Monday, May 14, 2012

The Internet Just Wants a Hug


I've long believed that you can tell a lot about a civilization by its entertainment. When Romans loved to watch people fight to death in gladiator fights, it said something about what large percentages of that people found entertaining, and the same can be said today. When reality shows and Saw sequels make so much money that studios will not stop making them, it says something about the civilization that we live in. It says that a large enough percentage of our population loves watching dumb people and fictional torture that the people who bring us our entertainment will make sure we are never without a steady supply of new idiots to gawk at and fresh and innovative ways of killing people painfully. But if people in general really do love these things, how come Hollywood says it's struggling? If our entertainment is being made based on what people really want, why does everyone complain that there's nothing good on TV? The entertainment industry has begun to base nearly all of its production line on what's lucrative, but given the growing despondency of audiences, I'm starting to think that money making can be deceptive as to letting us know what people really want. After all, a movie can flop for stupid, stupid reasons, and the same can be said for success. Reality shows, while they certainly have their audience, are really so popular with TV execs because they're cheap to make when script writers aren't being paid. Meanwhile, John Carter, a great movie with a pretty high audience satisfaction rate, pulled in low audiences because of a terribly executed ad campaign and is considered a flop chiefly because its budget was way higher than what it made back. So what can give an accurate depiction of what people are looking for in entertainment? Hows about just straight up asking them?

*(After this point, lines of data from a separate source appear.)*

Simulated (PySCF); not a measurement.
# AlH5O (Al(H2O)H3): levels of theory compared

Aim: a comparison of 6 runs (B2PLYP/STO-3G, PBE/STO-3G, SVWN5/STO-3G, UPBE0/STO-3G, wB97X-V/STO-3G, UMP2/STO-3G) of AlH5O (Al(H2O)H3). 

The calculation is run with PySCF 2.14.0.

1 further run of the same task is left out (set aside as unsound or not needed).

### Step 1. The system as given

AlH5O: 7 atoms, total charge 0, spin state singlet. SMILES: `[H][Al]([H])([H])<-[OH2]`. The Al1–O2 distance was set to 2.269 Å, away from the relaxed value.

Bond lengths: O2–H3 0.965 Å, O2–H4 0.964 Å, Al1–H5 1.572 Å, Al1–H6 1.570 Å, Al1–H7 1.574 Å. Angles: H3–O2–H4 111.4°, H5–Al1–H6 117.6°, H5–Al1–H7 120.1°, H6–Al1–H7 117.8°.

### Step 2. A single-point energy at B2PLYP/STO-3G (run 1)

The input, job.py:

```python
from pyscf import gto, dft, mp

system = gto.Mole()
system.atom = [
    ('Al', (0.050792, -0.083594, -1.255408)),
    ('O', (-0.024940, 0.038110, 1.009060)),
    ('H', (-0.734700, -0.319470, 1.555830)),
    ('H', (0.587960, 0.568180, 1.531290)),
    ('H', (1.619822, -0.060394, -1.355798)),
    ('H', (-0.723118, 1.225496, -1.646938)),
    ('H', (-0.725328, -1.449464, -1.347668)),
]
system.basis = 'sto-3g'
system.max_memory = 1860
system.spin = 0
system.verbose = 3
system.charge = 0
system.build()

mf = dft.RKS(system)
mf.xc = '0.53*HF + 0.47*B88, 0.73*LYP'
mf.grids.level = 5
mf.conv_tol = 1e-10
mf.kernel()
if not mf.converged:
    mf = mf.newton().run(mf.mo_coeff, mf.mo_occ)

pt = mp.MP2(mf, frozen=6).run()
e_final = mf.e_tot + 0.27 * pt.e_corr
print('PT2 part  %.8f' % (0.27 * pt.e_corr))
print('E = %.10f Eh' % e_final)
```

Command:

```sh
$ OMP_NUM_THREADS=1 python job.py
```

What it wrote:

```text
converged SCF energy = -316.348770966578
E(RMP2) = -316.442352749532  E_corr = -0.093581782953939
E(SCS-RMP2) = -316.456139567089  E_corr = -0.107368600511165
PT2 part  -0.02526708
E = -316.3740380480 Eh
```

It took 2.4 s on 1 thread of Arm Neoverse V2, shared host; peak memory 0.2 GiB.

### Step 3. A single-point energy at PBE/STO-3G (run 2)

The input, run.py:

This is what brings me to the internet.

You see, the internet right now can truly be said to be a cross section of humanity. Not long ago, that statement wouldn't have been accurate. The early internet was comprised mostly of brainy types, because only people who were good with computers could maintain or navigate early websites. Most of the sites that popped up at the beginning, therefore, catered towards the likes and dislikes of that demographic. This opened up a cycle that caused more nerdy people to flock to the internet, and more sites to pop up that were tailor made for nerds. Even as the internet grew and offered a little something for everyone, it first took the form of sites and forums for fans of certain things. Even when there were forums for sports teams and musicians, it still meant that most websites were essentially made for one demographic at a time.

This is basically as unreadable as Egyptian hieroglyphics.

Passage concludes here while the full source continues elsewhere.